Results of 2018 Audits: Universities

Tabled: 30 May 2019

3 Financial performance and sustainability

In this part of the report, we summarise the financial outcomes of the university sector for the year ended 31 December 2018 and comment on the sustainability of the sector in the context of information we obtained and observed during our audits.

3.1 Conclusion

The sector continues to be financially sound.

3.2 Financial performance highlights

Figure 3A shows that the sector's revenues and expenses continue to increase. Revenue growth is consistent with increasing student numbers, reflecting strong demand for university-level higher education, with expenditure also increasing proportionately to service this demand. However, part of the 2018 expense increase relates to accounting changes introduced by AASB 9. These changes resulted in:

  • investment losses accumulated in prior years being recognised as expenditure
  • unlisted equities being recognised at fair value (previously at cost), which in many cases resulted in their carrying values being written down to nil with the devaluation being recognised as an expense and reducing the net result.

Figure 3A shows that the sector's net result, adjusted for this one-off circumstance, has improved slightly over the 2018 period.

Figure 3A
Financial performance of the university sector for the years ended 31 December 2014 to 2018

Figure 3A shows that the sector's net result, adjusted for this one-off circumstance, has improved slightly over the 2018 period.

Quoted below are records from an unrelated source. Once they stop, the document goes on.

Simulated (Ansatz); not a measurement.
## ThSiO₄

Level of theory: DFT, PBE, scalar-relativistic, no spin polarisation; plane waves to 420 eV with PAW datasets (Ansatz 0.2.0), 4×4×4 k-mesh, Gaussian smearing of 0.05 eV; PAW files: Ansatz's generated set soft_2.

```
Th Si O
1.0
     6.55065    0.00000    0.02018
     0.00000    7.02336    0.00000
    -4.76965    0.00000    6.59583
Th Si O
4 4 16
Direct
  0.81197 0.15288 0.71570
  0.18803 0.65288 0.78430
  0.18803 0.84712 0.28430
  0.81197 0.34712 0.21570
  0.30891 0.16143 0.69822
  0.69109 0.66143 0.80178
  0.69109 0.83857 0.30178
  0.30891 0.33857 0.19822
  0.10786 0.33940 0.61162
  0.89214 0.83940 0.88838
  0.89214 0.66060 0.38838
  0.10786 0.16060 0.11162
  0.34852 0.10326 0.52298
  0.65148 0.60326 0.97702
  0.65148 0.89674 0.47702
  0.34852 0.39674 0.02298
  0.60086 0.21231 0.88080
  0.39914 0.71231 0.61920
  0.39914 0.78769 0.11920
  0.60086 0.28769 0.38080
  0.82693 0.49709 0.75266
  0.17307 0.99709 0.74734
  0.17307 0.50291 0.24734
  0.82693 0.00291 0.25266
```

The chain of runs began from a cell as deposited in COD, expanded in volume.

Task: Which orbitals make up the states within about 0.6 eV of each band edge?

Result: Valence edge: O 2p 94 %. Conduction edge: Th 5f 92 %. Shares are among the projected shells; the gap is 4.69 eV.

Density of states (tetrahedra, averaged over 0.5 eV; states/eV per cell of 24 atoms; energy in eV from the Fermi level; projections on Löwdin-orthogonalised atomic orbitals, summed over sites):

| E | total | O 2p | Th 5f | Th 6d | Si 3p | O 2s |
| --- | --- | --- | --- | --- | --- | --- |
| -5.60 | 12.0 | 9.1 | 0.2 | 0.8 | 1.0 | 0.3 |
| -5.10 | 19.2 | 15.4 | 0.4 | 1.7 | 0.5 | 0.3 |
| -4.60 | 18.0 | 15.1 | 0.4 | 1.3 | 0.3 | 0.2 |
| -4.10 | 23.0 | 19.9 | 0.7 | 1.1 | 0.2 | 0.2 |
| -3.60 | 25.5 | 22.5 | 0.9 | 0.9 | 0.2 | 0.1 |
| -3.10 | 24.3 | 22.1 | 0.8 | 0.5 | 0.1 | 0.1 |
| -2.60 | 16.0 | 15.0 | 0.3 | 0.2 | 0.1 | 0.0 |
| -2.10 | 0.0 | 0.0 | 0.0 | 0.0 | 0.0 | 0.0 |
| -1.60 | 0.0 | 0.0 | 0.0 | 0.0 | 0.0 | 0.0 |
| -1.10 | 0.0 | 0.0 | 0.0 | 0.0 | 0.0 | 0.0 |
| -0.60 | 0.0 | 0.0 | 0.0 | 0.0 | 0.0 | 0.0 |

Note: Figures have been adjusted for the two universities with qualified audit opinions.
Source: VAGO.

In 2017, we observed indications of unsustainable operations at Federation University Australia and Victoria University. Since then, both universities have taken steps to streamline their operations by reducing unnecessary expenditure and increasing the efficiency of their employee base.

Federation University Australia also increased its student numbers through the provision of additional course offerings, and the acquisition of Monash University's Berwick operations.

Victoria University trialled a new model of course delivery for its first-year students called 'Flexible Block Study'. It delivers course modules to the students one at a time, over shorter and more intensive periods. In contrast, the traditional model requires students to complete several modules concurrently over a full semester. This new course delivery model has resulted in some operational efficiencies and boosted student numbers due to the popularity of the format.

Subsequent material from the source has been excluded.